Justices to present $193,000 from Civil Legal Assistance Fund
Members of the Mississippi Supreme Court will deliver checks totaling $193,000 on Monday, Oct. 29, to civil legal assistance programs which help poor people seek access to justice.
The Supreme Court has directed that the money be divided among the state’s two Legal Services programs and the Mississippi Volunteer Lawyers Project. The distribution includes:
Supreme Court Justice Chuck Easley will present a check to North Mississippi Rural Legal Services at 10 a.m. Oct. 29 at the Legal Services office at 221 Commerce Street in West Point.
Supreme Court Justice James E. Graves Jr. will present a check to the Mississippi Volunteer Lawyers Project at 10:30 a.m. Oct. 29 in his fourth floor office at the Gartin Justice Building at 450 High Street in Jackson.
Presiding Justice Oliver E. Diaz Jr. will present a check to the Mississippi Center for Legal Services at 3 p.m. Oct. 29 at the Legal Services office at 520 East Pass Road, Suite J, in Gulfport.
Justice Easley said, “The Mississippi Supreme Court and the Mississippi Bar have worked hard to fund legal services for the poor and needy and to make sure everyone has the opportunity to be heard and represented by legal counsel. The Mississippi Supreme Court and the Mississippi Bar also recognize the obligation to make sure the courts are fair and impartial to citizens.”

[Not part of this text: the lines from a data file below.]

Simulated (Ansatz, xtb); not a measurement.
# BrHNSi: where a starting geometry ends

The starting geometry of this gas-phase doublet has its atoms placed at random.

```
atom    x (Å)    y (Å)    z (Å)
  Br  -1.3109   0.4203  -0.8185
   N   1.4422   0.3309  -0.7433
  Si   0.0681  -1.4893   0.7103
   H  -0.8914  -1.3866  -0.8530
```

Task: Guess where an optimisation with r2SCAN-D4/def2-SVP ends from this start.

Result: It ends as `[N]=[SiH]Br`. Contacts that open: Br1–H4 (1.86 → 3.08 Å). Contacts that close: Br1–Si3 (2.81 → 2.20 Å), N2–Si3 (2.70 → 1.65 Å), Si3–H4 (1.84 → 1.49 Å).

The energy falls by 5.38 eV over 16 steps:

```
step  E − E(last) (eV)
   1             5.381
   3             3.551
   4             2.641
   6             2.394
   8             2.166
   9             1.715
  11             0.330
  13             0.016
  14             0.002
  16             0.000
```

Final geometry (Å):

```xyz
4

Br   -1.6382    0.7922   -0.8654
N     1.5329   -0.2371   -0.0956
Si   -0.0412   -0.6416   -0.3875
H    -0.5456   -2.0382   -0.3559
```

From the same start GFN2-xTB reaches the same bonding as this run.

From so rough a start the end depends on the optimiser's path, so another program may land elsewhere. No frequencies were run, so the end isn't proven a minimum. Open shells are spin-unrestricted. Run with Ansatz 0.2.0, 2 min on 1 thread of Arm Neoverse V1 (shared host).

Justice Graves, who began his legal career as a staff attorney in a Legal Services office in Jackson, said, “It is important that all citizens have access to the legal system. Legal Services programs are designed to facilitate that access on behalf of those who cannot afford to pay an attorney. Without the services provided by the Legal Services Corporation, there are many citizens who would be denied access to the courts.”
Justice Diaz said the impact of Hurricane Katrina continues to be felt, especially by the people in south Mississippi. Resources of legal services providers were already strained. The storm exacerbated those problems. Access to the judicial system is crucial to those people struggling to recover and rebuild their lives.
Civil Legal Assistance Fund distributions are becoming more frequent as the fund generates more money to assist poor people with their civil legal needs. The presentations scheduled for Oct. 29 will mark the third time this year that the court has been able to make distributions from the Civil Legal Assistance Fund.
The Mississippi Legislature in 2003 created the Civil Legal Assistance Fund, which is authorized to accept money from any public or private source. The Supreme Court in March 2003 ordered collection of a $200 fee from out-of-state attorneys who represent clients in Mississippi courts, with the fees going to civil legal assistance for the poor. The Mississippi Legislature in July 2006 added a $5 fee to each civil case filed in circuit and chancery courts, with the fees going to the Civil Legal Assistance Fund.
The $5 special assessment has increased the amount of money available to assist poor people with civil matters. Between January and September 2007, the $5 fee generated $441,232. Fees from out of state lawyers through September totaled $53,600.
With the checks to be delivered Oct. 29, Civil Legal Assistance Fund distributions for the calendar year will total $724,663. Since the fund was created in 2003, $1,214,663 has been distributed to the Legal Services entities and the Volunteer Lawyers Project.
No tax dollars are involved.
Attorneys employed by the state’s two Legal Services entities provide civil legal representation to poor people in areas such as domestic law, housing, landlord-tenant disputes, land issues, trust and estate matters, will and probate matters, wage and employment issues, bankruptcy, and consumer disputes.
Representation provided by the Volunteer Lawyers Project, the Mississippi Center for Legal Services and North Mississippi Rural Legal Services is in civil legal matters. The programs do not handle indigent criminal defense.
North Mississippi Rural Legal Services provides civil legal assistance for poor people in 39 counties. Offices are in Clarksdale, Greenville, Oxford, Tupelo and West Point. The Mississippi Center for Legal Services serves clients from 43 counties. Offices are in Gulfport, Hattiesburg, Jackson, Meridian and McComb.
If Legal Services staff can’t handle the case, they may refer the person to a local private attorney or to the Volunteer Lawyers Project, which attempts to match the low income person needing legal services with a private practice lawyer willing to handle a case for free.